Final Destination

Final Destination in its purest, original form was really a genre defining film. The idea of Death being sentient, having a design and catching up with the people that have escaped it was both novel and exciting.

A school trip to France begins with the party boarding the flight. Alex (Devon Sawa) is a nervous flyer and is using every excuse to add to his nerves before they take off. Shortly after take off the plane gets into difficulty and explodes, killing everyone aboard. The Alex wakes up, still on the same plane and the events from his dream/premonition start to happen. Needless to say he gets spooked and a small group of students (and a teacher) are expelled from the plane which then takes off, and then explodes as was foreseen. The escapees are then mysteriously hunted down and die in some pretty gruesome, elaborate and mostly unpredictable ways by some unseen entity.
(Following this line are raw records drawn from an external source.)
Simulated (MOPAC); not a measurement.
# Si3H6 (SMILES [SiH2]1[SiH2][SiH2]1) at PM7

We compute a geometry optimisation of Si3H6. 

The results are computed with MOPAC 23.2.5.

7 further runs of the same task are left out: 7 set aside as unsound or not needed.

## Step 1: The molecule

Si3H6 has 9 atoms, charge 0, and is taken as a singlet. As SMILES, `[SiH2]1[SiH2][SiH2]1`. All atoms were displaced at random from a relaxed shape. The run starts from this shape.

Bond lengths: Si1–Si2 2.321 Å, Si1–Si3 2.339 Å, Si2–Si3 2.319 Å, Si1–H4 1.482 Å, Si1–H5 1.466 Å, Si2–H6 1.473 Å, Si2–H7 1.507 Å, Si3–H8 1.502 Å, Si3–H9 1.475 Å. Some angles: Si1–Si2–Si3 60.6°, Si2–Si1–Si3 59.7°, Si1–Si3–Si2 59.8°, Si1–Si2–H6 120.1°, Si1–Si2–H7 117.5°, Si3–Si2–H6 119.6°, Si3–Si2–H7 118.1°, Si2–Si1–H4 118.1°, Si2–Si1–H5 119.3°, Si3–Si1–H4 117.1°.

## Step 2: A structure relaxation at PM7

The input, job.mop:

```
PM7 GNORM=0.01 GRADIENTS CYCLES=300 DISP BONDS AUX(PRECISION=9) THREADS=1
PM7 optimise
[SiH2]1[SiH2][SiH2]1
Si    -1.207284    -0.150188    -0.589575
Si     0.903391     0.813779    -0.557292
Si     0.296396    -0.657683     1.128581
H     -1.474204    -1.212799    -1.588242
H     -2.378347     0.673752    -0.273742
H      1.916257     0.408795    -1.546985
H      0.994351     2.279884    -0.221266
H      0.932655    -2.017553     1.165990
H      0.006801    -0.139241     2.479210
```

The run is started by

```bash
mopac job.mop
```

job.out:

Final Destination, and the sequels don’t hang around either, with the action starting pretty much straight away and then the catching up beginning almost straight after, one by one people are knocked off with hardly any downtime in between it seems. This film also manages to control the atmosphere throughout, always guessing where and when Death is going to strike next to reclaim what is his/its (what gender pronoun do you give Death??). The performances from the mostly teen cast are pretty good by horror film standards including a young Ali Larter (Clear), Seann William Scott (Billy) and Kerr Smith (Carter). There is some exposition from the mortician that is way over the top, but it is sold creepily by the Candyman (Tony Todd), who crops up in most of the many sequels.

The thing I remember most about this film is actually the marketing that it had. Shots of the cinema goers reactions when one of the deaths occurs…..


John Denver makes a lot of appearances, due to the method of his demise and the plot of this film, and his songs are diegetic rather than score being played over the film, which is a nice touch, incorporating it into the film even more so.

The deaths are spectacular and gruesome, although not as much as some of the sequels (which take the premise and definitely runs with it!). That it spawned numerous sequels goes to show how simple and effective this type of film is but as with any ongoing series we do unfortunately get diminishing returns, but even these multiple sequels are still trying new, ever inventive ways of dying a horrible, grisly, mutilated death!